VIA FAX 202-326-2624

Nancy Ovuka, Esq.
Premerger Notification Office
Bureau of Competition
Federal Trade Commission
600 Pennsylvania Avenue, NW, Room 303
Washington, D.C. 20580

Re: (redacted)

Dear Ms. Ovuka:

We represent (redacted) in connection with the proposed acquisition (the Acquisition) by (redacted) L.L.C. (redacted) limited liability company and 99% owned subsidiary of s wholly owned subsidiary of (redacted) a subsidiary (redacted) for a total purchase price of $26,200,000 (the Purchase Price). The purpose of this letter is to obtain confirmation of our telephone discussion on September 22, 1995 regarding whether (redacted) must file a notification of the Acquisition with the Federal Trade Commission (the FTC) and the Department of Justice (DOJ) under the Hart-Scott-Rodino Act (the Act).

During our telephone conversation, you preliminarily concluded that the Acquisition will not meet the minimum requirements for filing under the Act. The following summary of the Acquisition and the status of (redacted) may be helpful to you:

The Acquisition

(Redacted) have entered into a letter agreement dated August 3, 1995, setting the basic terms of the Acquisition. As provided in the letter agreement, the parties will enter into a definitive agreement (the Asset Agreement) which will more clearly delineate the rights and obligations of the parties. The Asset Agreement will provide for a two-phase closing of the Acquisition. Closing of the first phase is scheduled for December 1995; closing of the second phase is targeted for May, 1996.

Currently, the assets (redacted) including the assets of all consolidated and unconsolidated entities controlled by (redacted) are considerably less than $10 million; however, the amount of assets acquired at the first phase of the closing of the Acquisition will cause (redacted) assets to exceed the $10 million threshold for filing under the Act prior to the second phase of the closing. Accordingly, (redacted) questions relate to the two-phase closing of the Acquisition.
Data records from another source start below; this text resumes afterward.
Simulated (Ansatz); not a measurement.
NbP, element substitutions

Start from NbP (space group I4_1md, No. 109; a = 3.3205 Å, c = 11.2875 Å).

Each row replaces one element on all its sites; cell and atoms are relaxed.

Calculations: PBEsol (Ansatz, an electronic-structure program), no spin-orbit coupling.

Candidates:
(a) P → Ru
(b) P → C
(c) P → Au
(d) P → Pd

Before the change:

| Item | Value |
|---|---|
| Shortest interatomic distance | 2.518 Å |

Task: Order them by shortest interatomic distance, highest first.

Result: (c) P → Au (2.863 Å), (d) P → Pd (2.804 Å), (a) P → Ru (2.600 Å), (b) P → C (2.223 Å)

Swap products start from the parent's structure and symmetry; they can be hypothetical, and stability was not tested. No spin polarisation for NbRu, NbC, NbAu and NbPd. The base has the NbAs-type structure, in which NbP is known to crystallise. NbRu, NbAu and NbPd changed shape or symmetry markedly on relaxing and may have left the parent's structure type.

You indicated in our telephone conversation that based on the following facts, the FTC would consider the Acquisition to be a single transaction: (i) despite the two-phase closing, the Acquisition is contemplated by the parties as a single transaction; (ii) there is only one Asset Agreement and plan of financing governing the entire Acquisition; (iii) the Purchase Price is the total price for all of the assets to be acquired in both parties of the closing; (iv) the type and classification of assets (real and personal property in connection with (redacted) franchises) are identical for both phases of the closing; and (v) the ultimate parent entity for each of the acquiring party and the acquired party for the entire Acquisition is the same for both phases of the closing.

Please confirm that the FTC considers the Acquisition to be a single transaction and, accordingly, that (redacted) are not required to file a notification with the FTC and the DOJ because the first phase of the closing of the Acquisition would cause (redacted) have more than $10 million in assets prior to the second phase of the closing.

The annual net sales (redacted) including the annual net sales of all consolidated and unconsolidated entities controlled by (redacted) also do not meet the $10 million filing threshold under the Act (redacted) will prepare its year-end financial statements for 1995, which will be the final regularly prepared financial statements prior to the second phase of the closing of the Acquisition. The net sales of (redacted) including (redacted) net sales from and after the closing of the first phase of the Acquisition, as of December 31, 1995, will be less than $10 million.

You indicated in our telephone conversation that (i) the determination of whether filing is necessary under the Act is based on the most recent regularly prepared financial statements prior to the time of closing of an acquisition, and, accordingly, (ii) it is not necessary to project the net sales (redacted) 1996. Please confirm that (redacted) understanding of the criteria for determination of annual net sales for purpose of the filing requirements under the Act as set forth in this paragraph is correct.

You stated in our telephone conversation that the FTC does not commit to writing any of its decisions in response to letters such as this; rather, the FTC will not (redacted) by telephone and place this letter in the FTCs file, and (redacted) will be entitled to rely on such notification. Please call me (redacted) notify me of the decision of the FTC or if you have any questions regarding this letter or the Acquisition. Thank you for your courtesy and prompt consideration of this matter.

Very truly yours,

(redacted)

cc: (redacted)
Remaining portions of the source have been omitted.